It is elementary that a probate court may construe wills for certain purposes, and that it must do so for the purpose of distribution.

4. SAME.

Held, that the orders of the probate court distributing the residue of the estate to the son, and later, on his death, to his widow, was proper.

Appeal from Hillsdale; Chester, J. Submitted October 22, 1918. (Docket No. 94.) Decided December 27, 1918.

Bill by Clara Crisp and others against Ellsworth Anderson and others for a construction of the last will of Elmer Stafford, deceased. From an order dismissing the bill, plaintiffs appeal. Affirmed.

James Donnelly, for plaintiffs.

Frankhauser & Cornell and Chandler & Retan, for defendants.

On July 23, 1894, Elmer Stafford died testate. Two paragraphs of his will follow:

"Eighth. I give, devise, and bequeath the sum of five dollars in money out of any of my estates to Martha Stafford, the wife of my son Howard Stafford, which sum is all that I wish said Martha Stafford and any of her blood relations ever to have of my property, excepting children she may have by my said son, Howard Stafford.

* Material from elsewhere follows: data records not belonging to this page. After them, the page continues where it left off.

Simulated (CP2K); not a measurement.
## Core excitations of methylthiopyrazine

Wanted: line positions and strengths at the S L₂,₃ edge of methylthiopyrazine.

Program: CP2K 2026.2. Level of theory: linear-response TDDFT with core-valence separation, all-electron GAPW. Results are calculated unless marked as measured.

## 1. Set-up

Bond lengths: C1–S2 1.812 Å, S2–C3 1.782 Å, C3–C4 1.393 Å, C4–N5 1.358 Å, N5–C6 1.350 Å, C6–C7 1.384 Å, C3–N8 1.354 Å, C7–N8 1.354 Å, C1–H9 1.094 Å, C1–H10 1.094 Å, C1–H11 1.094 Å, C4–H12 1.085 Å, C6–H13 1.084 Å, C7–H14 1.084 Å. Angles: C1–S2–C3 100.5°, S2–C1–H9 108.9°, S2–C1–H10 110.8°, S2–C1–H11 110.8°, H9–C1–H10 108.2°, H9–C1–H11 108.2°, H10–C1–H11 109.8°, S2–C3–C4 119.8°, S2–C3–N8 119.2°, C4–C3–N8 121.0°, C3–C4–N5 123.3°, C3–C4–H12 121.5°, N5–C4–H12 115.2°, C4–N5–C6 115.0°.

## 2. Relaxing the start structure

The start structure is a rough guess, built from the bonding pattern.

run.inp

"Ninth. I give, devise, and bequeath all the rest, residue and remainder of my estate, both real and personal, to my said son, Howard Stafford, he to go right on and use it according to his own judgment after I am dead and gone, but I want my said son Howard to make such disposition of the property I hereby will to him that it shall be kept in the line of the Stafford blood and if any be poor or crippled I would like my said son Howard to favor those first out of said property."

Howard Stafford, only son and sole heir of Elmer Stafford, qualified as executor of his father's will and on July 24, 1895, his final account as such executor was duly allowed by the probate court of Hillsdale county and the balance of said estate, both real and personal, was assigned to him as sole residuary devisee and legatee in fee simple. Howard Stafford died March 14, 1909, intestate, leaving a widow, Martha J. Stafford, but no children nor heirs of deceased children. Martha J. Stafford qualified as administratrix of said estate and her final account as such was allowed on September 25, 1909, and the residue of said estate was assigned to her as such widow. On March 29, 1916, Martha J. Stafford died intestate leaving no children, father, mother, brothers or sisters surviving her. Upon petition one Orville B. Lane was appointed administrator of said estate, an inventory of which showed personal estate valued at upwards of $3,000 and real estate valued at $8,500. The real estate being the same farm which was devised by Elmer Stafford to his son Howard Stafford in 1894. Said administrator filed a final account and petitioned the probate court for an order assigning and distributing the residue of said estate to the heirs of said Martha J. Stafford. Thereupon and before the day set for the hearing upon said petition plaintiffs herein, who are of the Stafford blood, filed their bill of complaint against defendants herein, who are represented to be the heirs at law of Martha J. Stafford, deceased. The bill prays for a construction of the will of Elmer Stafford, deceased, and that the probate orders of July 24, 1895, and September. 25, 1909, assigning said estate first to Howard Stafford and later to Martha J. Stafford be set aside; further that Lane, administrator, be required to account to plaintiffs for such of the estate as is now in his hands together with the rents and profits thereon.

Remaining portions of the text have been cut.